When we restart a VM Windows Server using Remote Desktop Connection the VM server is no longer able to be access using Remote Desktop Connection.
We have to log into the vSphere Client restart the VM Windows server again than after the VM Windows Server is accessbile with Remote Desktop Connection.
Why is does this happen?
Thank You in Advance,
Charles Burch
Hello Charles,
Are you using Guest-OS or VMware Tools to restart the Guest OS?
I advise using VMware Tools for this operation:
Is the VM going into a powered-off state when you try to initiate restart from Guest-OS?
This would explain why you would lose RDP connection (as it is off) and have to restart the VM.

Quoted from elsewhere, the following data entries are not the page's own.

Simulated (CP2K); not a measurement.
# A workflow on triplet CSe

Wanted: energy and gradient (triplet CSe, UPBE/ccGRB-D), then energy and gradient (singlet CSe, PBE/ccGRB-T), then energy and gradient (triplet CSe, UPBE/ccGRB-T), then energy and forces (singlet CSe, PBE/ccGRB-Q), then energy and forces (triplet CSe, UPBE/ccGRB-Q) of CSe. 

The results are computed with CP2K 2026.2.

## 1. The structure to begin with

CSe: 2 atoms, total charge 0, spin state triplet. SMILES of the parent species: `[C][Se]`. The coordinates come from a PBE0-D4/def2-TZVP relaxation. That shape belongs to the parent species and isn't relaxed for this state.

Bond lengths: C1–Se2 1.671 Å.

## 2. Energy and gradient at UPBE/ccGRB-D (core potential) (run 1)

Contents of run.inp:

I am not sure if RDP session can persist across Guest-OS reboot either way but please test using VMware Tools.
Bob
check this kb
I am using Remote Desktop Connection to restart my VM. After the VM reboots I am no longer able to access the VM using Remote Desktop Connection (from Windows). I have to log into the vSphere Client and access the VM from there and restart the VM again than I am able to access the VM from Remote Desktop Connection?
Well, sometimes the reboot process may hang for some reason - the remote desktop session is being closed and the RDP service status is stopped but the OS is still running waiting for other services to stop. I suggest you to monitor the reboot process and the RDP service status via vSphere client/web console.
Did you ever get an answer about this. I'm not sure the other people understood your question.
We are having the same issue. VM gets rebooted and then I can't rdp into that VM until I login from a console using the vsphere web app into the recalcitrant VM. Once I do that then I can rdp into the recalcitrant VM from everywhere on the network.
RDP service has usually very low priority in the Windows services startup order.
It's usually on the Delayed Start mode
If you have on the server some service that takes time to start (or you have slow storage), than you can wait for a while for RDP to start to work.
Please check in the event log how much it needs to pass since reboot to for OS to initiate RDP service start.